Since a few days, the “Cloud” pavilion by renowned Japanese metabolist architect Sou Fujimoto, installed in front of the National Gallery of Arts, has turned into a commercial advertisement for Vodafone “cloud” services. After previously mobile phone company Telekom turned Mother Theresa Square into a giant advertisement, yet another space originally intended for public debate and events has been converted into a zone rented out to commercial actors.
Fujimoto’s “Cloud” pavilion, which originally was commissioned in 2013 for Hans Ulrich Obrist’s Serpentine Gallery in London, was transferred as a “temporary” installation to the lawn in front of the National Gallery of Arts in Tirana in the spring. As it was originally designed as a site-specific installation embedded in lush environment of the Kensington Gardens, its displacement to the urban environment of central Tirana was not uncontroversial, especially because it completely blocked the monumental façade of the National Gallery, and because of the concrete foundation that needed to be constructed in the middle of its front lawn – effectively destroying one of the few green spaces in the center.
The installation of the “Cloud” (or “Reja” as it is known in Albanian) was primarily funded by the Luma Foundation of art collector Maja Hoffmann, who is also board member of Prime Minister Edi Rama’s Center for Openness and Dialogue.
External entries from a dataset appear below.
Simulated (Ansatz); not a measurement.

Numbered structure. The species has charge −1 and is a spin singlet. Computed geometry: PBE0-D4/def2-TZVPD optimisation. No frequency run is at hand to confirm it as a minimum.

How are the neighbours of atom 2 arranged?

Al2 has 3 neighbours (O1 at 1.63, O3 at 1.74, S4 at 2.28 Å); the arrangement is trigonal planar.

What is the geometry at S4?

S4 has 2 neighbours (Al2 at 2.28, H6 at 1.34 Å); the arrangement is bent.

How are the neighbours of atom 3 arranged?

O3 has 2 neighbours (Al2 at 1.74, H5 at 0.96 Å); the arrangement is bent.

The “Cloud” was inaugurated on May 28, 2016, in the presence Tirana Mayor Erion Veliaj, artist and Rama’s close collaborator Anri Sala, Hoffmann, Obrist, and Fujimoto. In his opening speech, Veliaj stressed that the project, which would “serve as a space for meetings or different cultural or social activities,” had not cost the citizens “a single cent” and that the project had been completely “free.”
Queried about the Vodafone sponsorship, Edit Pula, the former student of Edi Rama and Cultural Councillor to Veliaj who is in charge of the programming of the “Cloud,” responded that “every museum and every Serpentine pavilion has corporate events,” and that the Vodafone sign “did no harm to the Cloud.” Nevertheless, it remains unclear how the installation, which Fujimoto intended as “something melting into the green,” can be reconciled with the visual clutter placed in and around it by corporate sponsors, now that it appears that the “free” money is gone. If anything, the Vodafone adverts are a grave breach of authorial intention.